Melancholia

Melancholia

Thursday, September 2, 2010

Slow Boiled Frog

today is one of those days i feel the need to justify my time here at this dream job by using it do something else, like hey, write in my neglected blog.

so i went on my supposed vacation. i drove 11 hours with my bf. at ten o'clock the night before, one of his thoughtful family members told us she is catching a ride with us. i was so happy. she was then to catch the greyhound to her final destination. but as is typical with anything planned by his family, this didn't work out. supposedly the bus was full and she had to spend the night with us at my sister's, a rather uptight person who doesn't like unexpected visitors, likes it even less than me in fact. but anyways, it's done now. not surprisingly, i ended up wishing i had gone alone, as the V (my bf) and I didn't get along too well. i was a little surprised at how i missed him when he was gone though. he took a bus to visit his family in the next city over after spending a couple of days with me. i could go on forever about this but i think i will stop here.
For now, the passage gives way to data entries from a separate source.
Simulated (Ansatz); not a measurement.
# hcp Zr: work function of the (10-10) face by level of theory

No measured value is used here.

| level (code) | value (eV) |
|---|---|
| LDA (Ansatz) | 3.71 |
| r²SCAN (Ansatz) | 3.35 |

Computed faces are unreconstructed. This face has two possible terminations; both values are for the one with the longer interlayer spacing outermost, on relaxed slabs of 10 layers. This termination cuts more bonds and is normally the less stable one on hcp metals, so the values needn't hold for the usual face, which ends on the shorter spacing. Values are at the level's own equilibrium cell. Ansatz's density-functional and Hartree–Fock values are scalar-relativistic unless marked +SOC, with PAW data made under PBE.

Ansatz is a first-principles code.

it saddens me that it is already September. How did that happen, really? And then September leads to October, which leads to me turning 34 (oh God!) and then October leads to winter time torture. for the next 5 bloody months. every year i say i don't think i can take another winter here. i need to move south. maybe this will be the year that finally does it.

i've been neglecting both my writing and my exercise but I'm hoping to change that this week. i finally nabbed an evening alone last night, so i started back on the drudgery of editing my second draft. and tonight, will-power willing, i will go to my first class of drop-in yoga. at least, i think it starts today.

it's strange how crisis seems to develop into routine. with each emotional breakdown comes the almost-comfort of knowing that this is it. i can't take anymore. this breaking point will inevitablely lead to change or death. change or death. but then everything calms down, and nothing changes. and death doesn't come. but i keep going. i feel like that slow boiling frog only i am more self-aware than a dying frog. i know i'm slowly dying but i don't do anything about it. i just sit there and let it happen.